Speaker
Description
Understanding the behaviour of hydrogen in zirconium-based alloys is desired since these alloys are used for fuel cladding in light water nuclear reactors but are known to suffer from hydrogen pick-up and embrittlement during service, and delayed hydride cracking (DHC) during storage.
Reliably and accurately imaging hydrogen with atom probe tomography (APT) is challenging due to several phenomena that can lead to an artificial increase in hydrogen signal during an APT experiment[1,2]. With certain materials, such as zirconium, there is the added complication that common sample preparation routes can introduce additional hydrogen into specimens and even lead to phase transformations, altering the microstructure prior to analysis[3].

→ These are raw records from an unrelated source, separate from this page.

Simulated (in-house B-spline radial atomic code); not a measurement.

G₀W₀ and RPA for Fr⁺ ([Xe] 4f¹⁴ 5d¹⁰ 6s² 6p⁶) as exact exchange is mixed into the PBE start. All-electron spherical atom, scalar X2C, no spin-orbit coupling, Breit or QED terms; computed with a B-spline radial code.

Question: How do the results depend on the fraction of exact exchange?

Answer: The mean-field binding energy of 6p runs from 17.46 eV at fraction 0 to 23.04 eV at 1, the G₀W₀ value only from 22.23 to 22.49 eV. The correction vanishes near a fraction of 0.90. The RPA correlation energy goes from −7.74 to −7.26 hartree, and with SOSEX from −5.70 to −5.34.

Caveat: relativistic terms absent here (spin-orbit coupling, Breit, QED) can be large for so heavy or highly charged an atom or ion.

In this talk, we build on the work of Hanlon et al.[3] and Mayweg et al.[4] to show how the hydrogen levels present in zirconium samples vary in specimens prepared using Ga+ and Xe+ focused ion beams (FIB) at ambient and cryogenic temperatures. Transmission electron micrographs will be shown alongside APT data and estimates will be made as to the amount of hydrogen present in APT needles after FIB preparation.
We will then present results from a recent article[5], discussing how the use of cryogenic FIB preparation of zirconium samples can be combined with careful data analysis and computational modelling to enhance our understanding of hydrogen behaviour within the microstructure of zirconium alloys.
References
1. Yoo, S. H. et al. Origins of the hydrogen signal in atom probe tomography: Case studies of alkali and noble metals. New Journal of Physics 24, (2022).
2. Sundell, G., Thuvander, M. & Andrén, H. O. Hydrogen analysis in APT: Methods to control adsorption and dissociation of H2. Ultramicroscopy 132, 285–289 (2013).
3. Hanlon, S. M., Persaud, S. Y., Long, F., Korinek, A. & Daymond, M. R. A solution to FIB induced artefact hydrides in Zr alloys. Journal of Nuclear Materials 515, 122–134 (2019).
4. Mayweg, D., Eriksson, J., Bäcke, O., Breen, A. J. & Thuvander, M. Focused Ion Beam induced hydride formation does not affect Fe, Ni, Cr-clusters in irradiated Zircaloy-2. Journal of Nuclear Materials 581, 154444 (2023).
5. Jenkins, B. M. et al. Experimental and modelling evidence for hydrogen trapping at a β-Nb second phase particle and Nb-rich nanoclusters in neutron-irradiated low Sn ZIRLO. Journal of Nuclear Materials 587, 154755 (2023).